Explain your answers.

Solutions:

	time taken for ONE iteration and why	time taken for ALL iterations and why
1.	constant₁ to increment the counter	n * constant₁ as it iterates over all nodes in V.
2.	constant₂ to write on the array cell	n * constant₂ as it iterates over all nodes in V.
3.	constant₃ to add s on top of the stack	constant₃ as this line is executed only once.
4.	constant₄ to check if K is empty	constant₄ * 2m since the while loop is repeated as many times as nodes are added to the stack. Since a node is added to the stack when an edge incident to the node is found, then the maximum number of nodes added is equal to the sum over all nodes u in V of the degree(u), which is 2m.
5.	constant₅ to remove the top node in K	constant₅ * 2m since the while loop is repeated 2m times as explained above
6.	constant₆ to access explored[u]	constant₆ * 2m since the while loop is repeated 2m times as explained above
7.	constant₇ to access explored[u]	constant₇ * n since each node is changed from "unexplored" to "explored" exactly once. Note that since the graph is connected, then n ≤ m-1.
8.	constant₈ to advance the pointer over u's adjacency list	constant₈ * 2m since the for loop is repeated degree(u) times for node u, for a total of 2m (= the sum over all nodes u in the graph of degree(u)) times.
9.	constant₉ to add a node to the top of K	constant₉ * 2m since the maximum number of nodes added to the stack is 2m times as explained above

Total complexity: O(n + m), that is linear in the size of the input graph.

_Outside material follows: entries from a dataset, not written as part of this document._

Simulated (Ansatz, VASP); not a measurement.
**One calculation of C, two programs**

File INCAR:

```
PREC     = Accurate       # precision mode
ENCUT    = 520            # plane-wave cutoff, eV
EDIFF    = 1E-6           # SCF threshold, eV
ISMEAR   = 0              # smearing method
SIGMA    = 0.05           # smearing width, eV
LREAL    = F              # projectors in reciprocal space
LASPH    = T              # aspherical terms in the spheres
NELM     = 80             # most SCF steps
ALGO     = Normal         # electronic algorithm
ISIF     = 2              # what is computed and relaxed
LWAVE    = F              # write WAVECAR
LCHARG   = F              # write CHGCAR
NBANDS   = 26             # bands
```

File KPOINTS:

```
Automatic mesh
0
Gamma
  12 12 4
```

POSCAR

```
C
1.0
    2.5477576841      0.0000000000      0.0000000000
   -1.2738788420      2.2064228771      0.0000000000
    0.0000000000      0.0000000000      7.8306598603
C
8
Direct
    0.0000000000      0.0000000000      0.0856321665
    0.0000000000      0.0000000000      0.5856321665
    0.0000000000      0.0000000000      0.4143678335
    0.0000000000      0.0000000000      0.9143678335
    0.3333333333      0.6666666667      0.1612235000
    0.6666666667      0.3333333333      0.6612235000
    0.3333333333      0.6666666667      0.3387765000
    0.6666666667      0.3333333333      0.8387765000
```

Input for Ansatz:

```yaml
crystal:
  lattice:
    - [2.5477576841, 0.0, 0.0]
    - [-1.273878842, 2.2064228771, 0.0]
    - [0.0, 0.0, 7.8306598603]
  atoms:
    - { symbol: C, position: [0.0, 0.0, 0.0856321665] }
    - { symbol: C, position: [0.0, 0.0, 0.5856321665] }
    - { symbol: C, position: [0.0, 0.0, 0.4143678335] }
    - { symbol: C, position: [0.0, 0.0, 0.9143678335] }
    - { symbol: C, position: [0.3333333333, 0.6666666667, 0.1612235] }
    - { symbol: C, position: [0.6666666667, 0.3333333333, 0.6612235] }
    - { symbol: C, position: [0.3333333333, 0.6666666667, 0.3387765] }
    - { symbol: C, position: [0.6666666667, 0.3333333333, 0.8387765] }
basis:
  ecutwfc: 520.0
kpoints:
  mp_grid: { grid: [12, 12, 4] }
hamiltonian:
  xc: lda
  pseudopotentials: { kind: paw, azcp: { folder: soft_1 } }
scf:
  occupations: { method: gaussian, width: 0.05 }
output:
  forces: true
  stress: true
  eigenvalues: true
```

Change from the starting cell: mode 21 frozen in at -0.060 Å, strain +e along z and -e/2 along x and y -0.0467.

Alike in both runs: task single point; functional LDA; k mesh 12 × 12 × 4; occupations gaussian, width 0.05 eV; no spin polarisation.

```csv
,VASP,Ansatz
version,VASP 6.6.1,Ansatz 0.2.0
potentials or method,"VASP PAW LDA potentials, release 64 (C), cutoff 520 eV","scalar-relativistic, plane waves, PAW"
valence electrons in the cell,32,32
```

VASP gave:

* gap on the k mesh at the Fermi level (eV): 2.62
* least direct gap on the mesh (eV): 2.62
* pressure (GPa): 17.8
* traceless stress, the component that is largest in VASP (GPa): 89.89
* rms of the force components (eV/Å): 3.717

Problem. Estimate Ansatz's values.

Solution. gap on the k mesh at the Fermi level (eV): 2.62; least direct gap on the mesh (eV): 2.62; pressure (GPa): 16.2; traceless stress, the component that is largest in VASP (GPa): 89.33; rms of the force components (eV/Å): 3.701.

(15 points) Now, ASSUME THAT THE GRAPH G IS REPRESENTED USING AN ADJACENCY MATRIX. State clearly what changes need to be made to your complexity analysis above. For the lines of your analysis that remain unchanged (both in terms of the complexity and the explanation), JUST WRITE "SAME" IN THE CORRESPONDING LINES BELOW. Give the tightest possible upper bound in your big-O analysis for this new representation.

Explain your answer.

Solutions:

	time taken for ONE iteration and why	time taken for ALL iterations and why
1.	same	same
2.	same	same
3.	same	same
4.	same	same
5.	same	same
6.	same	same
7.	same	same
8.	constant₈ to increment the counter over the row u of the adjacency matrix	constant₈ * n * n since one full row of the adjacency matrix (length n) must be explored in order to determine which nodes are adjacent to u, and this is repeated for each of the n nodes in the graph (since each node is converted from "unexplored" to "explored" at some point during the execution of the algorithm).
9.	same	same

Total complexity: O(n + m + (n*n)) = O(n²), since m ≤ n*n.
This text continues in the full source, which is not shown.